The majority of our tenants are single professionals. They work hard, like to live in comfortable surroundings, so en-suites, garages, dishwashers and so on help 'sell' a property to them. Our tenants have good jobs with long-term stability, so our tenancies would run for two years or more. Tenants like this look after the property well, and one even did a full re-paint of the house with her builder dad, which she paid for in full and the results were better than the original builder's work.
Where we have let to couples, the formula is; both working, thorough referencing, both names on the tenancy agreement, always email both of them, and help them establish themselves in what for some may be a new living arrangement, the first time they've lived together.
We ask all of our tenants to pay by Direct Debit, which they do on the button, never miss a payment and we always email a receipt and a thank you, every month, on every property.
Retired people want security. Moving home is a huge ordeal at their time of life so they will do their best to avoid it. They know that to get security they need to pay the rent on time and treat your property with respect. They also appreciate a long term lease so that there is never the worry of notice to quit hanging over them and for this, they are prepared to pay a premium. At the natural end of the tenancy, your property is in good condition.
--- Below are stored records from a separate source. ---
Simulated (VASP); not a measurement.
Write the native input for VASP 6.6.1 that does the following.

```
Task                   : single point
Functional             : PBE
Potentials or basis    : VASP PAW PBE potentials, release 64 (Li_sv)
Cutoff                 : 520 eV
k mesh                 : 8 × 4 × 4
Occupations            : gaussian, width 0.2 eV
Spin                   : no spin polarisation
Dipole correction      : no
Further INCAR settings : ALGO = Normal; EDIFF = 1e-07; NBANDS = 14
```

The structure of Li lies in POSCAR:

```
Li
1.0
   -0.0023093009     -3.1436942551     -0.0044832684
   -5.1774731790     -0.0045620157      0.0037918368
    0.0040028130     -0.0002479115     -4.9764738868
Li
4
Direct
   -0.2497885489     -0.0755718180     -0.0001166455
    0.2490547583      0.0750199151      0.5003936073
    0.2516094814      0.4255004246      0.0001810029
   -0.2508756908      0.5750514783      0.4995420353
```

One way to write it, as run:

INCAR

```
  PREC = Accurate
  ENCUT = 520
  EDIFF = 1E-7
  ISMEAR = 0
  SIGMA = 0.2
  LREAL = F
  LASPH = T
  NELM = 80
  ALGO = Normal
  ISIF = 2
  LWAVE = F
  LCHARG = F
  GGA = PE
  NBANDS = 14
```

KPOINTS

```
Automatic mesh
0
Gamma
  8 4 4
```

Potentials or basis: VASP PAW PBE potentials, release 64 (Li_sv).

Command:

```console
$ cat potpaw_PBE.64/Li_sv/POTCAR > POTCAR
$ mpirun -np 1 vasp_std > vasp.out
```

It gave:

Both tenant and landlord win. Stable, happy tenants and a guaranteed premium rent and relatively low maintenance costs. It's not all one way, though. To keep the tenants happy, do repairs very promptly and very well, and don't raise the rent. That can be done at the start of a new tenancy.
My favourite type of tenants are of course those tenants who have all their references ready (employment ref, previous landlord ref, last 3 months bank statements and some form of ID, holding fees at the ready and of course, those looking to stay long term (they can demonstrate this by not requiring a 6 month break clause in the contract).
A good sign from a perspective tenant is if they do a check on you (i.e. the private landlord) too e.g. they could do this by checking out your Linkedin profile, asking to speak to the departing tenants, checking to see where the private landlord is going to lodge their deposit. Nothing too evasive from their side but enough to show that they are serious diligent tenants that you can feel comfortable to trust that they will pay their rent in time and look after your property.
A tenant willing to pay 6 months in advance can also be considered a 'favourite type of tenant'! Once the tenant has moved in, a favourite tenant could be a tenant who does not disturb you for every minor thing e.g. change of lightbulb, loose screw but still someone who keeps their eyes and ears open to let you know asap if there is a problem so that you can deal with it promptly before the issue gets out of hand.
My all time favourite tenant was a city executive from Tokyo who, accustomed to the confined spaces and soaring prices of the Japanese property market, thought London flats were palatially large and extremely cheap. He clearly worked all hours and barely used the flat because when he left and I did the checkout inventory, the instruction manuals were still inside the brand new oven where I'd left them three years earlier!
I think the most important type of tenant is ones that you can have a good relationship with. We all have different personalities so finding ones that agree with you on major points and give all the answers you want would be the best. After that i wouldn't really be too bothered what the personal circumstances are as long as there are no obvious warning signs.